It’s not so bad: New York Yankees look better than advertised

Banner for TTFB columnist Jackie Micucci's "The Bombers Blast" New York Yankees

New York Yankees pitcher David Phelps throws a pitch.
David Phelps is proving last year was no fluke.

The New York Yankees got off to a not-so-auspicious start to the season, dropping two at home against the rival Boston Red Sox. The doomsayers reared their ugly heads immediately. Two games, however, does not a season make. Nor does a baker’s dozen, but with almost two weeks’ worth of games under the Bombers’ belts, we can make some observations about the team.

They have the pitching. Part of the problem in the very beginning of the season was some atrocious pitching performances by CC Sabathia (whose career opening-day stats are 1-2, 5.80 ERA, 1.64 WHIP) and Hiroki Kuroda. Both have bounced back with performances much more suited to an ace and a solid number-two starter. Andy Pettitte is still a vital component of the rotation (2-0 with a 1.12 ERA). The only concern will be keeping his 40-year-old body healthy for an entire season. He missed his last start because of back spasms.

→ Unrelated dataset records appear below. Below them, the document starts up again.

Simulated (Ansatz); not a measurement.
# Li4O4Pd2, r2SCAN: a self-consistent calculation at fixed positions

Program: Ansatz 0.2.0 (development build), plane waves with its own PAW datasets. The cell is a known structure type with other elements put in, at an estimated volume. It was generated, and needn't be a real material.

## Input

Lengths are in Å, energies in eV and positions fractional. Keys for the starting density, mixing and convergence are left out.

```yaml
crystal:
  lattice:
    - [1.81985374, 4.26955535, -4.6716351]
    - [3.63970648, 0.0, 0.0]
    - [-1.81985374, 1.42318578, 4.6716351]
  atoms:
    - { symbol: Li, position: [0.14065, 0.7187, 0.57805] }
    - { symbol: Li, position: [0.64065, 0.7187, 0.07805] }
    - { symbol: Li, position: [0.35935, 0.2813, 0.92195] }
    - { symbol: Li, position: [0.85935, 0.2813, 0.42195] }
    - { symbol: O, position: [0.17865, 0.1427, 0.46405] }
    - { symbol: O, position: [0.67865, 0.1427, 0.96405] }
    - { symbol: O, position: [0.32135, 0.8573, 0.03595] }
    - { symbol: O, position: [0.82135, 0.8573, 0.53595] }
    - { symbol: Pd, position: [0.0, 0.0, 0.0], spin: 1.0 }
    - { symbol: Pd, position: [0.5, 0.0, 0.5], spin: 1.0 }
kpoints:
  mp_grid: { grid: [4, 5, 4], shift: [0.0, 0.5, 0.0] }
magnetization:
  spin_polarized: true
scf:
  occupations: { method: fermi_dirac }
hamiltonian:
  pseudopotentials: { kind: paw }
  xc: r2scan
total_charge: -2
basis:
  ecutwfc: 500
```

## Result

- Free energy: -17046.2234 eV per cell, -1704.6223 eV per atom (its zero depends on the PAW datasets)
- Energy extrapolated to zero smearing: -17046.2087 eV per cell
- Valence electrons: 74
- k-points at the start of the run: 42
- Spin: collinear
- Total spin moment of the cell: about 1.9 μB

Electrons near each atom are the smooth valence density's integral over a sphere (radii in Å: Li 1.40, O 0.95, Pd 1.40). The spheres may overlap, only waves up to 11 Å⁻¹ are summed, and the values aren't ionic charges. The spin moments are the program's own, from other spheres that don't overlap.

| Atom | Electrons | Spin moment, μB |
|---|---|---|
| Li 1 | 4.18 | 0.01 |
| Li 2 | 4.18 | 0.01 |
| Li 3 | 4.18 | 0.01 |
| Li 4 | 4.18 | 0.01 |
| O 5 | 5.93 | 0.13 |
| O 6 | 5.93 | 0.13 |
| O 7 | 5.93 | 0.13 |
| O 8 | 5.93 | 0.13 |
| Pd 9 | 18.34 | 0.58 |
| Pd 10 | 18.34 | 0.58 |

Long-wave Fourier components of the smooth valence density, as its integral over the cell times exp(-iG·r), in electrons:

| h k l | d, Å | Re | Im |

The real issues are coming from the younger, back end of the rotation. Ivan Nova managed to bounce back a bit on Tuesday night from his abysmal first start, but he only went five innings after throwing 94 pitches. Phil Hughes has been even worse. He’s 0-2 with a 10.29 ERA and has managed to go seven innings total in his first two starts. Both righties need to look over their shoulder because David Phelps, currently looming in the bullpen, has been pitching well proving that last year was no fluke.

They can still hit for power. Fans and pundits were wringing their hands about the New York Yankees loss of power. Between the injuries and the players lost to free agency, where were all those home runs going to come from now? Well, the Yankees have slugged 19 home runs, which puts them fourth overall in the MLB. Additionally, they are number two in the majors in both slugging percentage (.474) and on-base percentage (. 824). This is all before the weather has heated up and any of their key injured hitters have returned.

Maybe we were wrong about Vernon Wells. I admit I thought that Wells was going to be a total bust. We always hear about guys turning it around and having a great spring training so forgive me if I was dubious. While the sample size is small, Wells has looked good at the plate. His stats so far: .300 BA, .600 SLG, .991 OPS with three home runs. He’s also been a good citizen saying all the right things about being proud to wear the pinstripes. If Wells continues to put up the numbers, it may be the struggling Ichiro Suzuki who will be warming the bench when Curtis Granderson returns from the DL in May.

The New York Yankees are just a game or two shy of first place. I said before the season started that as long as they can tread water for the first few months, they will stay in the playoff hunt. For the moment, that is what they are doing and then some.